Hello Shailesh,

      Give distcp a shot. It runs a MR for copying data from source to destination, so the data can be copied parallely.

    Mohammad Tariq

On Wed, Sep 5, 2012 at 7:44 PM, Shailesh Dargude <Shailesh_Dargude@symantec.com> wrote:

Sorry Prabhu for hijacking this discussion a bit..  I wonder , what is the best practice to load the data in HDFS in general. Considering the size of the data ( many times its in gbs or TBs generally),   how are storage  and time constraints handled.


If anybody  can share your experiences or best practice it would great!




From: Chen He [mailto:airbots@gmail.com]
Sent: Wednesday, September 05, 2012 7:34 PM
To: user@hadoop.apache.org
Subject: Re: One petabyte of data loading into HDFS with in 10 min.


If it is not a single file, you can upload them using multiple threads to HDFS.

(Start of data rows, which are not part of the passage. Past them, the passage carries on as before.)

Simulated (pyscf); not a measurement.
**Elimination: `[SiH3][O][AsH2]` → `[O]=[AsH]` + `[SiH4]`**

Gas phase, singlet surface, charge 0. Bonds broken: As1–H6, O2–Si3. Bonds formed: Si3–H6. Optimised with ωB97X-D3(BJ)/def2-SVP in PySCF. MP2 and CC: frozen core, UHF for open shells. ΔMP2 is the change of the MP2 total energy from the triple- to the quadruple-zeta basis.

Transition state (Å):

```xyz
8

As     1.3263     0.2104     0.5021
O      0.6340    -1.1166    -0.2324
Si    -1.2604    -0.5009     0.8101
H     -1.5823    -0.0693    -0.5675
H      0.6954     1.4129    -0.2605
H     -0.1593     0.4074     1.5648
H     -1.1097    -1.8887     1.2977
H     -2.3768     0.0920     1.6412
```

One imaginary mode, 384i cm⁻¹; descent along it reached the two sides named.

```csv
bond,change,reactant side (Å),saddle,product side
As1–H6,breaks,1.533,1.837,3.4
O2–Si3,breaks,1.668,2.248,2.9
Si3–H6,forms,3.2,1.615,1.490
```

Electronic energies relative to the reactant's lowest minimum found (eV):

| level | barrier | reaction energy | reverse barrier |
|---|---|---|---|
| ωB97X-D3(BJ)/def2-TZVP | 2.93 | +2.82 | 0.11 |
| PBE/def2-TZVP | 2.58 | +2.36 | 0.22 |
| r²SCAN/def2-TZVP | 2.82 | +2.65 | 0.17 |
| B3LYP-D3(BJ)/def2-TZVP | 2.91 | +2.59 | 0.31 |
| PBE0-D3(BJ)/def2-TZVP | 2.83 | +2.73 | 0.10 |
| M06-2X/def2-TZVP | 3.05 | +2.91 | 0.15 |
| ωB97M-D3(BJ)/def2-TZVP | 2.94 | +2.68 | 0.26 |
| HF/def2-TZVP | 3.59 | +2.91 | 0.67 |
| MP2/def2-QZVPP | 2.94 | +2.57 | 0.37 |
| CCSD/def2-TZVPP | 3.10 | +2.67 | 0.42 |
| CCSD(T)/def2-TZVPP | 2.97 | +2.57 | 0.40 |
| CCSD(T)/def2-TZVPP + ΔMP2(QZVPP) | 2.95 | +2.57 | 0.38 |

On Wed, Sep 5, 2012 at 7:21 AM, prabhu K <prabhu.hadoop@gmail.com> wrote:

Hi Users,


Please clarify the below questions.


1. With in 10 minutes one petabyte of data load into HDFS/HIVE , how many slave (Data Nodes) machines required.


2. With in 10 minutes one petabyte of data load into HDFS/HIVE, what is the configuration setup for cloud computing.


Please suggest and help me on this.